Previous SectionIndexHome Page

John Robertson (Glasgow, Anniesland) (Lab) rose—

Mr. Gray: I am happy to give way to the hon. Gentleman, who was on the same trip.

John Robertson: Perhaps I can call the hon. Gentleman a friend because, as he rightly suggests, we were in Basra together. Does he agree that the air-conditioned tents that had been promised very early on were also missing and that, in temperatures of 52° C, more of those tents were required, particularly at night, when it did not get much below 45°?

Mr. Gray: The hon. Gentleman is, of course, quite right. Air conditioning may sound like a luxury, but in those conditions in the heat of the summer, it becomes a basic necessity, not only for sleeping and eating accommodation, which was sometimes absolutely oven-like, but for offices. I visited a number of logistics offices where computers and other equipment had seized up and was unable to operate simply because of the heat—leaving aside the personal convenience and comfort of the soldiers involved. We need to find ways to supply units that are air-conditioned more easily or, indeed, little air-conditioning units themselves, which can be easily fitted in ordinary tents. We saw that in some places, where air-conditioning equipment was supplied.

We must not forget about water-cooling systems. I was struck by the fact that a tank driver discovered that, by some curious means—my science is not good enough to explain—putting a bottle of water into a wet sock and driving it through the desert cools down the water. That was the only means that our soldiers had to make their water palatable. Perhaps we ought to find ways to supply water-cooling equipment in the future.

I also discovered more serious circumstances when I was out there, and the following story is known. The third echelon—in other words, the people who are right at the very back—were issued with two bullets each at the beginning of Telic 1. The argument might be that they were in the third echelon, right at the back, so they were in no danger and did not need bullets. That would

13 Jan 2004 : Column 720

have been a good argument for not issuing them with weapons either, but it is, quite frankly, absurd to issue a weapon with two bullets.

I believe that that situation was corrected after a couple of months, but during the peak of Telic 1, back on 18 March and thereafter, those soldiers were deployed to Kuwait—quite a long way back from the fighting—with only two bullets. That was silly in itself. One group of people in particular was badly affected: the fuel tanker drivers who were driving from Kuwait to the front line. They, too, had two bullets each, and it was necessary to have a whip-round around the unit and for the boys to chuck their two bullets into a hat so that the tanker drivers who were going up to the front line would have something like a magazine full of bullets. That is just absurd. We were not short of bullets; there was no reason to be quite so sparing with them, but I am told that that story is true. [Interruption.] The Minister shakes his head and says that that it is not true, but I went to Iraq and that is what the soldiers told me. I cannot think why they would possibly make it up.
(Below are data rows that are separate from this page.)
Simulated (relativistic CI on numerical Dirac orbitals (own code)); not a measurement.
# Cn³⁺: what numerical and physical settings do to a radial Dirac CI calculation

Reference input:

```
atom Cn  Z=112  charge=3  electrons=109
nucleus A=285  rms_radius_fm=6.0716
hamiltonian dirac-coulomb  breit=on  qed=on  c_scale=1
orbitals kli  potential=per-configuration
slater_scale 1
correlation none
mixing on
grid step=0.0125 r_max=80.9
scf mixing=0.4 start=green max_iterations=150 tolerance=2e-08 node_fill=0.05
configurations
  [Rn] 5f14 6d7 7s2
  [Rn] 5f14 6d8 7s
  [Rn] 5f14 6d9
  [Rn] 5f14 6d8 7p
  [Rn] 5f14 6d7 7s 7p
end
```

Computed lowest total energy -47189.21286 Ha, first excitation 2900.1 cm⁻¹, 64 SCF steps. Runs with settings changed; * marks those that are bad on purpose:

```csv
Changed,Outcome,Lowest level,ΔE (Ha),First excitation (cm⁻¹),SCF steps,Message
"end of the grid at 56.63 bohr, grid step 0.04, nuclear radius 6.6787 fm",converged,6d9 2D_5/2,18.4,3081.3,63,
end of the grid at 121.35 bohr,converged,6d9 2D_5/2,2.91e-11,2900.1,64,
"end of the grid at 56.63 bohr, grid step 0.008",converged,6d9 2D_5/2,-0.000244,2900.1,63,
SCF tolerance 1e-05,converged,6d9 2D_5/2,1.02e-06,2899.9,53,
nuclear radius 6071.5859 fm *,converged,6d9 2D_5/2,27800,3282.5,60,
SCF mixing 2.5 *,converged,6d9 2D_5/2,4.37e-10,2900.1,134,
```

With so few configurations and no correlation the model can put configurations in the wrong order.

Mr. Ingram: I was listening to what the hon. Gentleman was saying and commenting to my Front-Bench colleagues. Those stories may well be anecdotal, but we need to get to the bottom of them. Conservative Members have raised similar issues, which we are investigating, but it is interesting that the report never picked up those stories. If there was an institutional failure, I should have thought it would have come to the fore.

Mr. Gray: I apologise for misinterpreting the shake of the Minister's head. He is right that there was not an institutional failure. The logistical exercise was extremely good overall, given that 46,000 troops found themselves in broadly speaking the right place with broadly speaking the right kit. However, that does not necessarily diminish the importance of highlighting such little instances—although there was probably a perfectly legitimate reason for the situation that I mentioned—to ensure that the same thing does not happen again.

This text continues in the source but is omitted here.